To learn more about the development of coding and the emergence of low and no-code technologies, we asked Mamdouh Refaat, chief data scientist, to describe how he has seen the times and technology change, and what users can do now compared to what they could do when he was first starting out. Here’s what he had to say:
In the mid-1990’s when I changed my work focus from developing finite element analysis (FEA) algorithms (the field in which I hold my Ph.D. in engineering) to developing machine learning algorithms, we could do that only using the SAS coding language. At that time, I worked in a bank in Switzerland, and we called our field “data mining.” How “data mining” evolved to “data science” and machine learning is a different story. But in those days, we didn’t have many options; either users could program in low-level languages like C++ or Java or use the only high-level data modeling language available at that time, which was the SAS language. The only other language that was used to manipulate data was SQL provided by database engines. However, SQL didn’t provide any modeling features.
As the technology progressed, all the machine learning software vendors started developing tools for data scientists that didn’t require coding – instead, users could just point and click. Users expected these software tools would augment the SAS and SQL languages for data manipulation.
When R and then Python came on the scene, it was almost like driving in reverse. It was back to more coding than point and click. Nowadays, coding in Python is synonymous with data science. However, that’s not true, and that connotation shouldn’t be made.
Coding – either for data preparation or for developing of machine learning models – offers data scientists maximum flexibility and is limited only by the availability of libraries or repositories of ready-to-use code to perform the needed tasks. That’s where Python has been successful. Today, we can find a good implementation in Python that correlates to almost any task a data scientist can think of. With this statement, it’s easy to think Python is the end of story. But that’s not the case.
Because data scientists have done a good job showing that machine learning can be successfully applied to a multitude of problems, the demand for machine learning models has skyrocketed in the last decade; today, almost all large organizations either use machine learning or plan to very soon. But with this wider adoption came the repeated statement of the shortage in qualified data scientists to develop models and implement them. Responding to this challenge, machine learning vendors – like Altair – have invested in modeling tools that can be used by what Gartner calls the “citizen data scientist.” The low code/no code software tools are more suited to these users, who may not have the full theoretical knowledge of data science and machine learning techniques, but have good understanding of the organization data and business processes. However, the advanced data scientist who is comfortable with coding can also use the no-code software to increase productivity by developing a no-code model and then fine tuning via coding if needed.

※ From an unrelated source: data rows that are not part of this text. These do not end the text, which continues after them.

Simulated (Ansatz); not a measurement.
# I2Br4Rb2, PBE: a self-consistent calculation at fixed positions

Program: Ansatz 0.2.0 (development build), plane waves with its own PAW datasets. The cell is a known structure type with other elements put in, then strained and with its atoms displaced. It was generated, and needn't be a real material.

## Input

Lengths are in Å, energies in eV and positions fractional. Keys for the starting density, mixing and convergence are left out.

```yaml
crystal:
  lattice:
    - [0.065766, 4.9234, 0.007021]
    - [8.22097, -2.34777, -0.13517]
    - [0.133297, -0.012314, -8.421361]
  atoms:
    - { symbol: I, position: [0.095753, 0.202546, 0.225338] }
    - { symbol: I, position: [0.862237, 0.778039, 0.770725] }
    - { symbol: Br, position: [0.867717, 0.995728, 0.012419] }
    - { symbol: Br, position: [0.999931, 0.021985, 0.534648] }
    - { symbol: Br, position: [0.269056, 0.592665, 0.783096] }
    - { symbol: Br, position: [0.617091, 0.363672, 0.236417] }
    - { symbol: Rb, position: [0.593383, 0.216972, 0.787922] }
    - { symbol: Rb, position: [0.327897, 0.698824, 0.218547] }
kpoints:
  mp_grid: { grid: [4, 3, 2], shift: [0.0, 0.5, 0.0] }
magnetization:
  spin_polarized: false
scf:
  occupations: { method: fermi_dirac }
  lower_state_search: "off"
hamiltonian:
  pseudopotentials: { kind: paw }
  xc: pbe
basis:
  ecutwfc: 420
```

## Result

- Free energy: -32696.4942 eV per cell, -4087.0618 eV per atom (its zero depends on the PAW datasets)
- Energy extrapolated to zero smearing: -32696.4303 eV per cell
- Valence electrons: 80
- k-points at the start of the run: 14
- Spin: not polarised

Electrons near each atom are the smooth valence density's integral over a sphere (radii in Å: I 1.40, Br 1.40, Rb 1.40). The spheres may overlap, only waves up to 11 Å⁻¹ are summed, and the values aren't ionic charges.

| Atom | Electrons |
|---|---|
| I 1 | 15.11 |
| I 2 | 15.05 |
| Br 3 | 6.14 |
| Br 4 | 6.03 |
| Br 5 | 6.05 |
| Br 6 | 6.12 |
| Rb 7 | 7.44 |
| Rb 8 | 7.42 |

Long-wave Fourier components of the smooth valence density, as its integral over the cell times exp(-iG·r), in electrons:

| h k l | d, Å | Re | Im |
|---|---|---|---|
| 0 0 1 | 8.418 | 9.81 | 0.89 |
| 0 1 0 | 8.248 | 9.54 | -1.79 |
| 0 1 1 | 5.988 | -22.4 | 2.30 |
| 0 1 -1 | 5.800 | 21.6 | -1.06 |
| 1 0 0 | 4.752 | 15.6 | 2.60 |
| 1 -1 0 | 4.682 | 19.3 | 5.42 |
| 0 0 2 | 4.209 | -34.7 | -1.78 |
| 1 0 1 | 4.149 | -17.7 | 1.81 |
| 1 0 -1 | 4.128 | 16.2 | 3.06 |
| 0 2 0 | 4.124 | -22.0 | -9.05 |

This was one of the main strategic directions that Altair has taken over the last three years to support both coding experts and coding novices. With recent acquisitions, Altair now offers the option of low/no coding development of the entire lifecycle of modeling, from data acquisition to deployment. In addition, Altair’s tools offer users the ability to code in the languages of SQL, SAS, R, and Python. These two modes of working with data and developing models are seamlessly integrated into one workflow-based environment within our tools.
So, the (citizen/or not) data scientist/analyst can now work in both modes, and languages, while working in the same environment and cooperating seamlessly with other users.
Another challenge data scientists have been facing for some time is when working with more than one language or software, the data storage formats and the need for the tedious and error-prone task of import and export operations. For example, when users wanted to prepare the data using the SAS language and then use a no-code software for modeling, like Altair Knowledge Studio, they used to store the results in SAS dataset, then import the data to Knowledge Studio to develop, say, interactive decision trees. However, the market is now moving to automatic data conversion. For example, Altair products like Knowledge Studio and SmartWorks Analytics now automatically convert the data from one format to the other without burdening the user with the details. This is enabled by the ability to natively program within these products in the languages of Python, R, SQL, and SAS.
In conclusion, Altair answers the question in the title of this article by doing two things:
- Enabling users to use both no/low code and code-intensive workflows (in the languages of Python, R, SQL, and Python) in a streamlined, workflow-based set of products, and
- Automating the data conversion from one format to the other to enable the use of different languages, and coding/no-code operations on the data and for model development.